Obstacles exist for banks to meet ECB’s instant payments goal

The cost of joining instant payment platforms will be one of many hurdles banks and payment services providers must overcome to meet the European Central Bank (ECB)’s 2021 instant payment target, according to the head of cash clearing services at Societe Generale.

“It is [the expense which will be of concern], plus all the evolution on ISO 20022, plus the new Single European Payments Area (Sepa) scheme which is going to come in 2022. It is the accumulation of regulation,” says SocGen’s Jean-François Mazure.

On November 26, Reuters reported that Valdis Dombrovskis, European Commission vice president, told a conference he expected instant payments to be available across Europe by the end of 2021.

“By that time, everyone in the EU, people and companies, should be able to carry out domestic and cross border instant payment transactions in all payment situations,” he said. “EU banks must become fully available for providing and receiving instant payments across the EU.”

Banks – and in particular small European institutions – are only beginning to gather knowledge around the topic, says Mazure. This will speed up given the changes that are expected over the next three years, he adds.

In July 2020, the limit for a Sepa credit transfer (SCT) instant transaction will increase from €15,000 to €100,000, according to Mazure this change could make “the liquidity issue a topic of discussion”.

The ECB is also expected to launch a new real-time gross settlement (RTGS) system by November 2021 to replace the existing Target2 system. And Swift announced at the start of November it was beginning to move EBA Clearing’s EURO1 payment system to the Iso 20022 standard which is expected to be completed by November 2021.

On December 3, SocGen announced the launch of an API which can be connected to a bank’s existing infrastructure to provide their clients with instant payments. The bank is working on building a solution for corporates and hopes to expand its reach in the future to international payments according to a spokesperson.

SocGen will have AML and fraud prevention checks run on the background of the API to fulfil its own regulatory obligations, a feature but the bank will not provide as a service. While integrating the API depends on the core banking of the bank and how its applications are built, Mazure says implementation can take between three to six months.

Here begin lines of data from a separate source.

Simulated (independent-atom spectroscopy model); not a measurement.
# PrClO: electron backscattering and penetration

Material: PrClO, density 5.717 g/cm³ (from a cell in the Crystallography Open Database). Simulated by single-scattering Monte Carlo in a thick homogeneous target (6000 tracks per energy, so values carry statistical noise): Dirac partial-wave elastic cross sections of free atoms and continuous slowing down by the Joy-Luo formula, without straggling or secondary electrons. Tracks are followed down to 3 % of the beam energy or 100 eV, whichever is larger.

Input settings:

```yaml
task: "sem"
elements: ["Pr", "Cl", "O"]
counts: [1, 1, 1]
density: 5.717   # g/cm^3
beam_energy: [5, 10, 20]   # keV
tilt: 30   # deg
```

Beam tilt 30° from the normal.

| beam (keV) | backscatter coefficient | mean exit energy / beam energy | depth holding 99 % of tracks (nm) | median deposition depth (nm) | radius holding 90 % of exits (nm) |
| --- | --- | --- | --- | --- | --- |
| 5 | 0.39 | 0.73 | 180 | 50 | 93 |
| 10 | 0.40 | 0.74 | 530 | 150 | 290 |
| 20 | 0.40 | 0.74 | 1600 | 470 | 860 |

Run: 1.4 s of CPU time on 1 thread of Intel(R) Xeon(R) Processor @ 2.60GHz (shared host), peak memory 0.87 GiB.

Tests are ongoing on the API’s connection to the European Banking Authority’s instant payment system, RT1. The spokesperson says the connection is expected to be ready by February. The bank is also looking to connect to the European Central Bank’s instant payment settlement system, Tips, before summer next year.

For Mazure, the bank has no other choice than to be connected to all of the systems.

“It is definitely a pity to be facing such complexity, but it is often the reality that we encounter in Europe, so we have to adapt. And maybe one day we will have more simple systems or schemes in front of us, but for the time being that is not the case.”